This asymptotic result can be embedded within a more rigorous analysis of the dynamics of the equation

$$\begin{aligned} \frac{\textrm{d}^2 \widehat{f}}{\textrm{d} X^2} + \widehat{f}\,\frac{\textrm{d} \widehat{f}}{\textrm{d} X} + \widehat{f} - \eta \,\frac{\textrm{d} \widehat{f}}{\textrm{d} X}= 0\,, \end{aligned}$$
(3.11)

as we show in the next section. Eq. (3.11) is obtained by taking \(\text {sgn}(rq) =1\) (as we found above) and setting \(\widehat{f}=f -\kappa \) in (3.7), with \(\eta =-(\kappa + \nu ) \in (0,2)\).
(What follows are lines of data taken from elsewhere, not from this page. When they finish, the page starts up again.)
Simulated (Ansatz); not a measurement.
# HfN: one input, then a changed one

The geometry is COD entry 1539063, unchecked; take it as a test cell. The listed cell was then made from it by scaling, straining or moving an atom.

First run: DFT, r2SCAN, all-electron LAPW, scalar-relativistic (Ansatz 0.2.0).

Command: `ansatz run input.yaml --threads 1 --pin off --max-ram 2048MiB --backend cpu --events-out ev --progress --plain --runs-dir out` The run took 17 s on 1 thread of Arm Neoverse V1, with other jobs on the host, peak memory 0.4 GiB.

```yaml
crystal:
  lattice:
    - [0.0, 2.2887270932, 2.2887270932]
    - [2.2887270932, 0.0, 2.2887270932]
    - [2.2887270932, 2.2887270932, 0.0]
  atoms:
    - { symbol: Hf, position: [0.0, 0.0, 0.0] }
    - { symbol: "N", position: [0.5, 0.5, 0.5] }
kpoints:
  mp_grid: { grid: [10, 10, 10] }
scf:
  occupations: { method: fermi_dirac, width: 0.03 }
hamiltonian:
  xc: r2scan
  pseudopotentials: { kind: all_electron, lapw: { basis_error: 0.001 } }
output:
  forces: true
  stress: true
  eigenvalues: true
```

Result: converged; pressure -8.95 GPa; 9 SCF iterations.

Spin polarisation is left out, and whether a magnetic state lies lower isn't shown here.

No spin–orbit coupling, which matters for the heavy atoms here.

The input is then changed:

4 Global dynamics of the Liénard equation

We now discuss the global dynamics of the autonomous Liénard Eq. (3.11) with parameter \(\eta \in (1,2)\). There is a vast research literature devoted to qualitative studies of Liénard type equations (see the discussion in [25]) but mainly from the perspective of limit cycles; the specific form (3.11) is not encountered in these considerations. Equation (3.11) looks disarmingly simple, but, as discussed in Sect. 3, there are no explicit non-trivial solutions available. We prove the following result.

Theorem 1

For \(\eta \in (1,2)\) the unique solution to (3.11) with initial data \(\widehat{f}(0)=2\eta \) and \(\displaystyle \frac{\textrm{d} \widehat{f}}{\textrm{d} X} (0)=0\) is global (that is, defined for all \(X \in {\mathbb R}\)), with damped oscillations for \(X<0\) and amplified oscillations for \(X>0\). More precisely, the solution admits infinitely many local extrema, arranged in a strictly increasing sequence \(\{X_k\}_{k \in {\mathbb Z}}\) with \(X_0=0\), \(\lim \limits _{k \rightarrow \pm \infty } X_k=\pm \infty \), and such that the solution is strictly monotone between the interlacing local positive maxima at \(\{X_{2k}\}_{k \in {\mathbb Z}}\) and the local negative minima at \(\{X_{2k+1}\}_{k \in {\mathbb Z}}\). Moreover, \(\lim \limits _{k \rightarrow -\infty } \widehat{f}(X_k)=0\) and \(\lim \limits _{k \rightarrow \infty } \widehat{f}(X_k)=\infty \), with \(|\widehat{f}(X_k)|\) strictly increasing as \(k \in {\mathbb Z}\) increases.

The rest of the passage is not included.